Location: Salon 2
This is a roundtable in the Cyberlearning 2017 Roundtable session.
Cross-Community Interaction for Sustained Knowledge Building
Jianwei Zhang
Fostering cross-community interaction for sustained knowledge building is a new challenge and opportunity for cyber-enabled collaborative learning research. This project tests a multilevel emergence approach to cross-community interaction, which is mediated through boundary-crossing knowledge objects. A design-based study was conducted in a set of Grade 5/6 knowledge building communities. The classrooms studied human body systems with the support of Knowledge Forum over multiple months. As the students conducted focused inquiry and knowledge building discourse within their own community, they reviewed productive threads of ideas and posted syntheses in a cross-community space, as synthetic boundary objects. A set of idea thread syntheses from previous classrooms studying human body systems was also posted in the cross-community space as a resource. Qualitative analyses of classroom videos, online discourse, and interviews provide a rich description of how the students conceived, generated, and interacted around the synthetic boundary objects for knowledge building across communities. Insights gained from these analyses help us to refine the re-design of Idea Thread Mapper to support cross-community interaction as an expanded layer of knowledge building discourse.

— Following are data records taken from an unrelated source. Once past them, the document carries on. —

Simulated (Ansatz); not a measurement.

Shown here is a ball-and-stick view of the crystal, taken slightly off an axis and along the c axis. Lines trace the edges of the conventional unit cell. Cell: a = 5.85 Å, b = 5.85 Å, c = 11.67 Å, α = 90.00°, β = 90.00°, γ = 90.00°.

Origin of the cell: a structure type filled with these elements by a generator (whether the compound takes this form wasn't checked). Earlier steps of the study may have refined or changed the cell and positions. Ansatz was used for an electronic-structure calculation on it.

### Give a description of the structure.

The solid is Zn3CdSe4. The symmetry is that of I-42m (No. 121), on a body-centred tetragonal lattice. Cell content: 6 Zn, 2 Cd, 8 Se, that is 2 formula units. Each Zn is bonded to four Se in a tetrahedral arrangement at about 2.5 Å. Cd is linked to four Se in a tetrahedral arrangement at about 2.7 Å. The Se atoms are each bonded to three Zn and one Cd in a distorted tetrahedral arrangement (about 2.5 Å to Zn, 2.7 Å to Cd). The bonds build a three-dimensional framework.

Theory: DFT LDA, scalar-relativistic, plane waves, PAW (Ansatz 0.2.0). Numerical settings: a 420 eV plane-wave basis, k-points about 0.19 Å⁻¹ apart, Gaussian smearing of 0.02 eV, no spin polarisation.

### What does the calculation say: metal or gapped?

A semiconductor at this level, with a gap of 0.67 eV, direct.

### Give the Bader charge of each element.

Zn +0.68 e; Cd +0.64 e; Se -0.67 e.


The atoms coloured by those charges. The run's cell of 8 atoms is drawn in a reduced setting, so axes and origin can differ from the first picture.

Project: Homepage, NSF Award #1441479 – Connecting Idea Threads Across Communities for Sustained Knowledge Building
Cyber research and international collaborations
Eric Hamilton
Around 120 K-12 students and teachers have formed a network of sixteen digital makerspace clubs in the US, Namibia, Kenya, and Finland, with the expectation of club members producing digital media projects (initially videos) around STEM topics in collaboration with each other. Funded primarily by NSF’s Informal Science Education program, the effort includes a sizable research component and a focus on the nature of international and cross-cultural STEM collaboration among precollege students and their teachers.
Project: Homepage, NSF Award #161284 – Research on an International Network for STEM Media Making and Student-led Participatory Teaching
Commercializing Educational Innovations for Dummies (READ: Faculty)
Perry Samson
We nurture and promote our innovations in education for the sake of contributing to the scholarship of cyberlearning. However, all good grants come to an end and the decision needs to be made whether and how to sustain the innovation post-NSF. This round table offers advice on how to vet your sustainability options, which include downsizing but maintaining enough to continue the research, cajoling your IT department to support it longer term as a campus resource, selling the technology to a commercial firm or creating a business entity to grow the innovation further. This round table is designed to invite conversation about the realities of all these options. Included will be a chance to learn about resources that may be helpful, especially if you have a curiosity about commercialization.